On the other hand, in my experience firing aversion doesn’t match up very well to this theoretical worker paradise of loyalty flowing both ways. It is the deadwood worker who usually benefits from this loyalty, and the dedicated hard working employee who pays for it. And quite often the hardworking employee isn’t real pleased by the whole situation. Quite often there is a lot of underground distress going on in these firms, which doesn’t lend itself to economic efficiency nor workplace happiness.
My vote is that firing aversion is mostly a bad thing.
Daniel Klein
Feb 5 2012 at 6:03pm
Firing aversion is an idea that fits Smith’s enumeration of “the Order in which Individuals are recommended by Nature to our care and attention,” or what is called by some his social-distance theory of sympathy, and by Levy and Peart the sympathetic gradient:
“Among well–disposed people, the necessity or conveniency of mutual accommodation, very frequently produces a friendship not unlike that which takes place among those who are born to live in the same family. Colleagues in office, partners in trade, call one another brothers; and frequently feel towards one another as if they really were so. Their good agreement is an advantage to all; and, if they are tolerably reasonable people, they are naturally disposed to agree. We expect that they should do so; and their disagreement is a sort of a small scandal. The Romans expressed this sort of attachment by the word necessitudo, which, from the etymology, seems to denote that it was imposed by the necessity of the situation.”
That is from TMS pp. 223-24.
Jim Glass
Feb 6 2012 at 12:43am
In the NFL the head coach could certainly enjoy cutting players from the team by delivering the message, “You’re gone! Hand in your playbook”, himself personally, if he wants to.
But invariably the job is delegated to a low-level coach, known as “the Turk”, to perform.
It seems the Head Coach and other top coaches are sufficiently averse to the job to use their rank to make some low-level guy do it, in the typical case.

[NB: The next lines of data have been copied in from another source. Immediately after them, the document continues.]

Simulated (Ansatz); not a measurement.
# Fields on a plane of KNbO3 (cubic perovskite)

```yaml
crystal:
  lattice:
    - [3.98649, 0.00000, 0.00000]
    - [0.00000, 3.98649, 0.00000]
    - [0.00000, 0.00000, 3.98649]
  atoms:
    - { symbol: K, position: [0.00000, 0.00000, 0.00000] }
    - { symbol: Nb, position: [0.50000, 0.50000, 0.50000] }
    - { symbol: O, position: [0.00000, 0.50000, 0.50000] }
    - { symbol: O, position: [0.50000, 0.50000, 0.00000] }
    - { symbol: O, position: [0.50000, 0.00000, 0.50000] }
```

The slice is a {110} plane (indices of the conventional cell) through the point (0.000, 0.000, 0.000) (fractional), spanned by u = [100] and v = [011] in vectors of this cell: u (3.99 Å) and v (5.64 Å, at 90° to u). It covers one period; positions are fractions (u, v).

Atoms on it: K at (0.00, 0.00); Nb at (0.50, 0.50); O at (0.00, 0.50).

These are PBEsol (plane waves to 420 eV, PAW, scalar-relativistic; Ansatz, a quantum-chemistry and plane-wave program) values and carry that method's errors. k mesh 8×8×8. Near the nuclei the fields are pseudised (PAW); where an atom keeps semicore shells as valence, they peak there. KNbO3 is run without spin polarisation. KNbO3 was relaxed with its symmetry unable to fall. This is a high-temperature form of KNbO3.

And this is where “firing” players is an absolutely basic part of the job — in every training camp the number of players starts high but has to be cut to 53 — so it reflects no unpleasant admission on the part of the coach as to “hiring the wrong people”, or the business under-performing, or any failure like that. Apparently, they just don’t like to do it.
Alan
Feb 6 2012 at 9:50am
One major effect I saw of firing aversion was managers moving people to other less-critical positions. Results? Convincing others managment was clueless or spineless, having people do work that wasn’t needed (burning $$$), or someone (in or out of the company) better suited not getting the less critical position. It is true that I generally used normal restructuring to clean those situations up as I progressed in responsibility, but I think it was an aversion to confrontation more than human kindness that led my predecessors to shuffle instead of clean.
Dave
Feb 6 2012 at 10:05am
I worked in management at a Fortune 500 company whose name you all would recognize.
At the lower-management level, termination was psychologically difficult for a manager because our company had a well-cultivated reputation as a “family.” So when an incompetent/incongruous employee came up for termination, he’d have that thought on his face as you told him it was time to go. You felt like a complete hypocrite, disowning your kin.
At the upper-management level, we all learned that the “family” stuff was just a PR ruse. It always amused me, in a dark way, to see it dawn on a manager that not only had he been deluded all his career, he was now expected to act as if that delusion had never occurred, and go out and treat subordinates (and peers) as if he worked in any other cutthroat business environment.
Harun
Feb 6 2012 at 12:04pm
When you fire enough people you learn its not so bad, I suspect. (In my company, my partner does this, and I think she almost hires and fires too much, but maybe testing employees is a good idea. Note this is occurring in Asia, where there is less legal stuff to worry about.)
We also had situations where our employees came and told us to fire a new hire – we wanted to give her more time, but they said she was hopeless. That was an easier fire to do than most.
Then you have the employee who managed to lose a large customer and cause other havoc – no feelings of guilt with that one!
JMW
Feb 6 2012 at 2:50pm
Interesting points. But really none have been applicable in my personal experience (of note, managing a global unit with 350 staff).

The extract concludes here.